JUST back from a couple of days walking in Burns’ country, and I’m willing to bet the bold Rabbie would be birlin’ in his grave if he could see the state of his beloved Glen Afton.
There’s devastation and vandalism on a personal and industrial level here that I have rarely seen elsewhere.
The ancient woodland forms a narrow corridor between the Afton Water and pastoral land and has long attracted superlatives.
It is home to a wide variety of birds including willow warblers, redwings, goldfinch and chiffchaffs, and contains a mixture of ash, birch, hawthorn and hazel as well as ground flora such as barren strawberry, wood sorrel and primrose.
There is a cairn, built in 1973 by the New Cumnock Burns Club to mark their 50th anniversary, which overlooks the water honoured by the Bard in ‘Sweet Afton’.
Flow gently, sweet Afton! amang thy green braes, Flow gently, I'll sing thee a song in thy praise.
I suspect Burns’ song would now be lost beneath the rumble of the giant trucks and earth-moving machines going about their business in the extension of the Afton wind farm.
It seems ironic that the area lies within the Southern Uplands ESA (Environmentally Sensitive Area) designation. The turbines around the Graham summit of Windy Standard are well established but the scale and speed of the current spread is mind-boggling.

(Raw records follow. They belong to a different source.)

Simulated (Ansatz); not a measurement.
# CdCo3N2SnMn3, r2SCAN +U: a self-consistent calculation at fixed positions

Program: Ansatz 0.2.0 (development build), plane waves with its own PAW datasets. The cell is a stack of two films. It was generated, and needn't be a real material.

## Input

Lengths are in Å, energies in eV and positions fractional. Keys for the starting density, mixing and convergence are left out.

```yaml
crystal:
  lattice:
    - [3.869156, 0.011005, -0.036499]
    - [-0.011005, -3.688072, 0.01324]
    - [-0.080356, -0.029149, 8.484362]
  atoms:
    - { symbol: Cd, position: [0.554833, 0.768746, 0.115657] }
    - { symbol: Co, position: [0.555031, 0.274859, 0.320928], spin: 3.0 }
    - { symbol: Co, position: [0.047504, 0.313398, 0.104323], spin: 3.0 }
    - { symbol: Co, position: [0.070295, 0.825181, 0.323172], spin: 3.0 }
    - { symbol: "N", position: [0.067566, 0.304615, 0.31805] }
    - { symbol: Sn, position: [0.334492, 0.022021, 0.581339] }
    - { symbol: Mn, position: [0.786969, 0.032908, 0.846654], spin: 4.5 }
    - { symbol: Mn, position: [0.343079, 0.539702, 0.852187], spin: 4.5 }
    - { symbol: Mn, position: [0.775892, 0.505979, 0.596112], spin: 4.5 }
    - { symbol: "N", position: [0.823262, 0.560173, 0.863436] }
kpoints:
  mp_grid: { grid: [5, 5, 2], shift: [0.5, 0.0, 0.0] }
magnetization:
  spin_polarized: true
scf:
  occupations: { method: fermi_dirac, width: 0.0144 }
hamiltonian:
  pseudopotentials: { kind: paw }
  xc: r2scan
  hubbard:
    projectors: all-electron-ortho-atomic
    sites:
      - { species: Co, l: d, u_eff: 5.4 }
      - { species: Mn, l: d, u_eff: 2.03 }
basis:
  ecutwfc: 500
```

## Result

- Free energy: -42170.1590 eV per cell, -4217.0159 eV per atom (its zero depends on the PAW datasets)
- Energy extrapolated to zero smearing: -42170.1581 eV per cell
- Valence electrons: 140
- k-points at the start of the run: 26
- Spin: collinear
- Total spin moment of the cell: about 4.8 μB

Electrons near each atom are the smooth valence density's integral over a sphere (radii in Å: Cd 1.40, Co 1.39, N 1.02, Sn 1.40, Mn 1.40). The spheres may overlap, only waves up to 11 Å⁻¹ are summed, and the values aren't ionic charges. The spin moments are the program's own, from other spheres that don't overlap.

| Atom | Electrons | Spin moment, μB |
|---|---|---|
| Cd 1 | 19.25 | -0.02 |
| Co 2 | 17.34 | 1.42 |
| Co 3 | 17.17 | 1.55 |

Parts of the route to Windy Standard are now lost amid the many ploughed roads and turbine link-ups. Even the track over Lamb Hill and Wedder Hill is buried under a sea of churned-up ground, concrete bases and industrial machinery everywhere. It was a relief to vanish into the mist for a couple of hours before coming over Meikledodd Hill to be faced with the rage of the machines again.
Whole swaths of forestry have been chopped down, leaving boggy, blackened ground with broken branches and stumps sticking up in every direction, more reminscent of a natural disaster of biblical proportions. One section along the side of the reservoir looks like it has been ‘trimmed’ by a team of blind men handed chainsaws after a night in the pub.
A road is being pushed up high on the slopes of Blacklorg Hill, effectively closing an industrial horseshoe round the south end of the water, the newly bulldozed ways white with a mix of concrete and mud.
At no time was there ever a problem with walking there. On the contrary, every driver waved, every passing workman was happy to chat. These people are only doing their job. But putting aside the politics and the pros and cons of wind farms, it’s heartbreaking to see this utter devastation. Even with the best will in the world, the landscape will take decades to recover.
Even more disturbing was the amount of personal littering. There was rubbish everywhere. The usual car park at the head of the glen has been shut due to the danger of falling trees, and now lies in an overgrown state with a skewed fence and warning sign.
The alternative parking area was strewn with bottles, cans and various other rubbish. Worse still was the sight down the slope into the trees where rubbish bags had been tossed, burst open, spilling their contents over a large area. This looked far more deliberate, van loads of trash being brought here to dump. There was also the almost inevitable empty bottle of Buckfast.
A few cans, a few bits of paper, I would normally collect and take away. This was different. I would have needed a forklift. Who drives to a beauty spot to dump their rubbish?
I felt like weeping. I’m sure Rabbie would have done the same.